Original Date: 06/05/2006
Revision Date: / /
Best Practice : Programming with VERICUT to Reduce CNC Setup
Rockwell Collins implemented the off-the-shelf VERICUT solid-model-based machining simulation software that downloads data directly from the company’s Unigraphics mechanical design software. The simulation software enables Rockwell Collins to do virtual verification of machine tool paths and programming accuracy and compare the virtual part result to the as-designed part, which has helped reduce programming and inspection time and prevent machine crashes and costly damage to equipment.
Verification of new computer numerical control (CNC) machining programs was a costly and time-consuming task in the Rockwell Collins fabrication manufacturing area before the implementation of a simulation software tool. Due to the variation created by both manual programming and computer-aided-manufacturing data translation from the Unigraphics solid model mechanical design software, Rockwell Collins had adopted a standard operating procedure of dry runs or first runs in wax to conserve raw material and prevent costly damage to machine tools and spindles resulting from high-speed crashes. During this verification step, machining equipment was not usable for production, effectively decreasing the capacity of the fabrication area to produce both sellable products and engineering prototypes. In addition, 100% inspection after each machining process was standard practice as a result of these upfront sources of errors and variation. To reduce these inefficiencies, Rockwell Collins implemented a simulation tool that would seamlessly integrate design data with CNC machine programming data and provide off- line virtual verification within a software environment before the first machining setup of a new prototype or product.

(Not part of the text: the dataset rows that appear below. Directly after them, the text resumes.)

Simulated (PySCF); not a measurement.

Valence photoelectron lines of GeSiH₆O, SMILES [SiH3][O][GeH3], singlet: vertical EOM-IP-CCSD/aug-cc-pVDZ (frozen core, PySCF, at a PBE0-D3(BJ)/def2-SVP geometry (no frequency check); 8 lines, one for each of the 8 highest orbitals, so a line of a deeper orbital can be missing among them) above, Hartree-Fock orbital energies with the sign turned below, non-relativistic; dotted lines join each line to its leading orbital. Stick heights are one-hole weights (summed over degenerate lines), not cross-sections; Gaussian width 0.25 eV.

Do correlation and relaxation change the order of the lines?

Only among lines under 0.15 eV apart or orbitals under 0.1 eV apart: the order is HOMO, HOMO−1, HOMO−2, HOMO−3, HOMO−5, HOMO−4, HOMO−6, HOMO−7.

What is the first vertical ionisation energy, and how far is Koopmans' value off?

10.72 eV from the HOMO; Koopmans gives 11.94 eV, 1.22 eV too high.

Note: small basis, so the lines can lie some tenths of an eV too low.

Rockwell Collins chose to add the VERICUT simulation package as part of its standard transition to production procedures for the fabrication manufacturing area. The software downloads solid model and tool path data created in the Unigraphics design software and simulates all of the machining operations in order as programmed by the Rockwell Collins industrial engineer. As the simulation runs, the software automatically identifies and highlights tool crash points, allowing the engineer to make any corrections to the tool path programming within the virtual environment. Once the simulation has been created and executed, the engineer can import the as-designed solid model to overlay on top of the simulation result model for direct comparison. Rockwell Collins has used this capability to create rapid and effective feedback from the manufacturing floor to the designer without a single machine setup or piece of metal stock being cut. The virtual environment of the simulation software also enables an estimate of machining run-time and cost, providing increased resolution to the cost and scheduling of the company’s fabrication resources and products.
As a result of implementing the VERICUT machining simulation software tool in its fabrication manufacturing area, Rockwell Collins has reduced the time required to verify new CNC programs by 50% and has eliminated 100% inspection of finished products. Inspection is now done only on first articles. Tool path confirmation times have been reduced from an average of 30 minutes to less than 10 minutes per program. Rockwell Collins has effectively eliminated the upfront variability in the transition of new products from design to production in the fabrication manufacturing area, eliminating or reducing many of the costly operating procedures they had adopted to account for and protect against the effects of this variability.